Nice performance shot that captures the movement, vibrancy, and energy of the musicians, as well as a little of their quirkiness (the badly abused baby doll is creepy but attention-capturing). Well caught
This scene is fascinating and more than a little bit creepy. I won't speculate as to what the creators of it had in mind. The possibilities could vary wildly. I like that you made sure several of the posts extended above the lake's horizon line, and that you kept the formation on the left, allowing their shadows to extend the fulll width of the image. Interesting and vaguely disturbing.
The purple water lilies were enough to entertain the eye with the beautiful Monet-like reflections in the rippling pond. But we also get a delightful and enormous frog in elaborate detail. What good fortune, and nice capture.
Just a robin is plenty. It is notable that your robin looks very unlike the robins that live in the US. Only the coloring seems similar. But it's a pretty bird, and you've caught it in perfect profile against a lovely blurred background.
It's a great illustration of the joy of making music together.
Nuff said.
Your title puzzles me a bit (could be due to Australian idiom).
A "mosh pit", in my understanding, is the area where the audience is most actively enjoying the show (sometimes VERY actively, with jumping and body-slamming into eachother and with waves of motion and stagediving or crowd surfing etc.)
For the musicians themselves, I would call their energetic behaviour "jamming".
I like the shot: good balance between main subject and context.
At first I felt like it was a bit too centered, but actually it is not because the more busy scene above is nicely counterpointed by the clear calm water below.
And the heron is walking a plank with room for him to move further left. The mind's eye already sees him doing just that.
Feels like pan flute upside down jammed into the sand.
It could be my perception, but your horizon feels like it is leaning slightly (left lower than right). Sometimes hard to judge correctly when there is land on one side on the far horizon. Stlll, it feels to me like a slight lean, maybe triggered by the desire to have the highest pole stand vertically.
Disney could be interested in this image. It feels like classic fairytale material.

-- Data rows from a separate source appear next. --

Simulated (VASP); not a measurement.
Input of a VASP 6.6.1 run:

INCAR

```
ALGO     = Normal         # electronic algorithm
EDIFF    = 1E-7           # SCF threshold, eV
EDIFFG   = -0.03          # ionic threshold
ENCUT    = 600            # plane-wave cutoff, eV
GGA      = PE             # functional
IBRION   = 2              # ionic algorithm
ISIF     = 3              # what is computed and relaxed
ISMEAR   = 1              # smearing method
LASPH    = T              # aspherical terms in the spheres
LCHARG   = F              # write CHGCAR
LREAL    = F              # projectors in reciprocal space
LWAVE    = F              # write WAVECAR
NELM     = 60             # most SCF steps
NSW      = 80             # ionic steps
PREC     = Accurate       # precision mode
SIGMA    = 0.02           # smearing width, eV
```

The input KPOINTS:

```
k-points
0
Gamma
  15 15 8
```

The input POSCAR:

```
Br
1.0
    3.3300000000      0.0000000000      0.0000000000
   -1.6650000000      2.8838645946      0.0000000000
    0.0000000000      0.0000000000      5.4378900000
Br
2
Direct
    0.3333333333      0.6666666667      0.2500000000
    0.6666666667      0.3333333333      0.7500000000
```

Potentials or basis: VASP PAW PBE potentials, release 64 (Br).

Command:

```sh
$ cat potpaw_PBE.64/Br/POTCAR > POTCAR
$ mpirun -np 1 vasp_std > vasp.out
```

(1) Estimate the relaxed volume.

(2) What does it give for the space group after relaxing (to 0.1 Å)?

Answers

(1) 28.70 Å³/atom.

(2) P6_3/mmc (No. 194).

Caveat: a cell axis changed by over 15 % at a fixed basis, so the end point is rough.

What I like most is that the flowers are subjects that command attention first.
The camouflaged frog comes as a pleasant later discovery.
The shallow DOF allows for superimposing two subjects that would not work well together if both were clear and sharp.
The twig hanging upside down is fragile but can still compete with the bulky tree trunk behind it.
I think that this is a very clever presentation, in which the fact that we have centered symmetry, works wonderfully well.